Erik:    Well, I agree with you, Pippa, and I just want to put this in perspective. It sounds like you and I agree that Scott Bessent didn't come take the Treasury Secretary job just so he could oversee the issuance of operations of currency during the course of his time in office. He came to do this, as far as I can tell, for the purpose of re-architecting the global monetary system and rethinking the way the capital formation process delivers capital to formative new businesses. That's really big. Is that an exaggeration for me to say that's what this guy is up to?

Pippa:    No, no, that is exactly what he is doing. He is re-architecting the global financial system in a way.

Erik:    And the capital formation process for private capital calmly and quietly whilst hoping nobody notices from the looks of things.

Pippa:    Yeah, not just for the US, as well, also for China. So, for example, I think there's something going on that's really important in China right now, which is a split between the CCP, the Communist Party, and Xi, the Premier. And what's going on is the Communist Party is looking at this saying, look, what Trump and Bessent are offering China is a road into the future. Unlike the previous administration that was saying, just cancel China, right? Just block them, but you can't block what, 1.7 billion people, they're not just going to go quietly into poverty. You have to make a way for them to have hope in the future, and that is what is being offered by this new arrangement. And interestingly, the Communist Party has been clearly having internal conversations going, wait, why are we talking about going to war with the Americans? Because we don't have the demographics for that. The economy is in no shape for that. And in fact, Trump is saying he's willing to negotiate over Taiwan. So, we don't need to have a fight about that, but what we do need is to build revenue, income, higher standards of living, cash flow for workers. And actually, this road that Scott Bessent is showing us would provide that hope for a better future. And so slowly, you start to hear about strategies and positions that are not what we were hearing from Xi Jinping. So, they're even succeeding in shifting the domestic policy position in a place like China.
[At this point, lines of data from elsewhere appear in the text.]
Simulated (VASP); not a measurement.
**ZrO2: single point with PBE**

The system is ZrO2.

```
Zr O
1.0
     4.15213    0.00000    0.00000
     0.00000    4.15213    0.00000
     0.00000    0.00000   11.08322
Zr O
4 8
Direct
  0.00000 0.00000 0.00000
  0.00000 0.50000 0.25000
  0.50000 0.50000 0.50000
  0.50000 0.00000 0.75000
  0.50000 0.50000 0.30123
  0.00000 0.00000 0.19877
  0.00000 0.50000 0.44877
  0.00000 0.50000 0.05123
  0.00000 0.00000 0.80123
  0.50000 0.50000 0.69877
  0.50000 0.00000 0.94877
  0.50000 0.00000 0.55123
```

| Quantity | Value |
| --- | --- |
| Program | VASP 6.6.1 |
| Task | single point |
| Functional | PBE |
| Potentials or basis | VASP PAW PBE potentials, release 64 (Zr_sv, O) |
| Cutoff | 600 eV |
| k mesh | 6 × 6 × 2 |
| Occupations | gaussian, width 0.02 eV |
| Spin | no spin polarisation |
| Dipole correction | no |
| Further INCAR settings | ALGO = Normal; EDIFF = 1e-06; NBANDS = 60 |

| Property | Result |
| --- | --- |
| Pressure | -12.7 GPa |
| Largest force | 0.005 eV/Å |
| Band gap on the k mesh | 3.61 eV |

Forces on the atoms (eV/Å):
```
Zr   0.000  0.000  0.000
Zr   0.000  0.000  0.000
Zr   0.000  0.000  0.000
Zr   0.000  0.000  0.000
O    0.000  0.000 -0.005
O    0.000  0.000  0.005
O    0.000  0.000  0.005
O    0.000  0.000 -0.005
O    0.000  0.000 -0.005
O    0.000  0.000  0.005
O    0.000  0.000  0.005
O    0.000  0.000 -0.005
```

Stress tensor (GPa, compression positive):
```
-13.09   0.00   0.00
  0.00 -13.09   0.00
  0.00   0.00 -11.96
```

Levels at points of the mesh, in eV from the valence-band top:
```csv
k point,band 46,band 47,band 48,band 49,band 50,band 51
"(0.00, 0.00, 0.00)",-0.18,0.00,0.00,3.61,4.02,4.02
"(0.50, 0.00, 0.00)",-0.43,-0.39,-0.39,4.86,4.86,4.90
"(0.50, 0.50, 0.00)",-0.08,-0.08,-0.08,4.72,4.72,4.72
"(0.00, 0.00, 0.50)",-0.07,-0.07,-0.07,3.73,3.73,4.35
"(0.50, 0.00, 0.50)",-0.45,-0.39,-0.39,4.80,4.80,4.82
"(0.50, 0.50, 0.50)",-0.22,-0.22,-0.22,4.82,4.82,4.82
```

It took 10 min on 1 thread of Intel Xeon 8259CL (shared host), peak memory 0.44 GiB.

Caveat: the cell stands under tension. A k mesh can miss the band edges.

Erik:    Pippa, you've written about a Sixth Party system giving way to a Seventh Party system. What the heck are you talking about?

Pippa:    Okay, so all you have to do is go to Wikipedia and write in Sixth Party system, and you're going to get the explanation. But in short, we Americans don't have a long memory. We forget that we are not on the first system of parties in the United States, right? We used to have the Federalists and we had the Whigs, and where the heck did they all go? The answer is, we have had five different party systems since the foundation of the Republic. Today we're on what's called the Sixth, the Sixth Party system involves two main parties, Republicans and Democrats. But I think that this current party system is failing on both sides, and we're leaning into what will become known as the Seventh Party system. Now, we could go into, what do I mean by why are they failing, and what does the Seventh Party system look like? But I'm just making the point that we have done this five times before, so it's not new. It's just, people don't remember that we used to have other parties in the past that also disappeared and reformed into something more modern and more useful.

 

Erik:    Pippa, let's jump into something that's been in the news in a big way, which is Jeffrey Epstein. Frankly, I don't want to talk on MacroVoices about all the sex scandal stuff and sex trafficking, certainly with respect to the victims. It's a horrible thing, but it has nothing to do with macroeconomics. You're the only person I've ever heard say, hey, everybody, stop paying attention to the sex scandal and look at what else Jeffrey Epstein was into. Tell us more.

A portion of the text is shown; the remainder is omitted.